As the squadron of helicopters accompanying the US president roars across the sky, black limousines stand bumper to bumper in the street below and, in the style of Greta Thunberg, a young woman protests against current climate policy on the pavement nearby. The Annual Meeting of the World Economic Forum (WEF) in Davos brings together a series of contrasts within a confined space and creates a bustling confusion in the highest town in Europe.
A stream of visitors flocked to the ETH Zurich pavilion outside the gates to the WEF’s official Annual Meeting. Shortly after the opening of the “RETHINKING Creativity” exhibition on Tuesday lunchtime, the space is full to capacity with several school classes, WEF visitors and local residents jostling around the exhibits. “Interdisciplinarity is the key concept that describes ETH’s exhibition at this year’s WEF,” says ETH President Joël Mesot at the opening ceremony. “Our exhibits cover everything from quantum computing to robotics and a knitted piano, bringing together the worlds of art and technology.”
The mystery of quanta
In the middle of the room, the “Pond of Possibilities” hangs from the ceiling. This exhibit uses waves in water and their interference to illustrate how a quantum computer explores a large number of possibilities in parallel in order to find the right answer. Visitors can influence the interference patterns by selectively placing obstacles in their path and thus designing “algorithms”.

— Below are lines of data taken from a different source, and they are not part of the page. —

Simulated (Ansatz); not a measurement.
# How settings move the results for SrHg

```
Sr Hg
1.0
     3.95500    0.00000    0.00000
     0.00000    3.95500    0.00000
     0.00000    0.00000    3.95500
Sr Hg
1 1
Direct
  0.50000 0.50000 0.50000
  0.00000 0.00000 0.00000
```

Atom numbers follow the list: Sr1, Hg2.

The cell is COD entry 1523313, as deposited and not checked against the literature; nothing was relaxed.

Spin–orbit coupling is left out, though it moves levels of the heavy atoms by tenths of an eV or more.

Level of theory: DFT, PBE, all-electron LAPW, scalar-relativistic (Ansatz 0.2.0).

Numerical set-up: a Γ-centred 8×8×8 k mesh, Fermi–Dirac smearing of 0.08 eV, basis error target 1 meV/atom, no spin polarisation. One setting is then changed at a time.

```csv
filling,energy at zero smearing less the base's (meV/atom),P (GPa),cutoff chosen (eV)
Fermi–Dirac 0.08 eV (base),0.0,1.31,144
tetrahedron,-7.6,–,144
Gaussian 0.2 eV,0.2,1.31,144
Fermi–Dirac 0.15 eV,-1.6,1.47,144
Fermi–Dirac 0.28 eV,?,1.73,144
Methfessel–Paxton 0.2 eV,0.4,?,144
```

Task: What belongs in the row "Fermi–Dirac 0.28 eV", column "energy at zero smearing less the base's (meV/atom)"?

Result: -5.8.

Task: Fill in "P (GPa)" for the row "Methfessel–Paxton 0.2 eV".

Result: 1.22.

The pond is just one of many installations on the subject of quantum computing. With active support from designers, ETH researchers created these exhibits to bring the key concepts of quantum physics to life. On the evening of the opening ceremony, an expert panel at the “Demystifying Quantum” event attempts to explain the world of quantum physics to the audience, but as ETH quantum physicist, Jonathan Home says, “Quantum mechanics follows rules that defy our everyday experience.” The mystery remains, at least for the time being.
Chaos as a breeding ground for new ideas
Diving into new worlds and chaotic states requires new ways of thinking. It thus marks the start of a creative process – or at least that is the view of Joe Paradiso (find the ETH podcast with him here). For the MIT Media Lab researcher, one thing is certain: “Creativity needs disorder. Ideas arise from chaotic environments.” People combine existing knowledge from different disciplines to create something new – be it concrete columns from a 3D printer, pianos from a loom or industrial robots that play with dolls.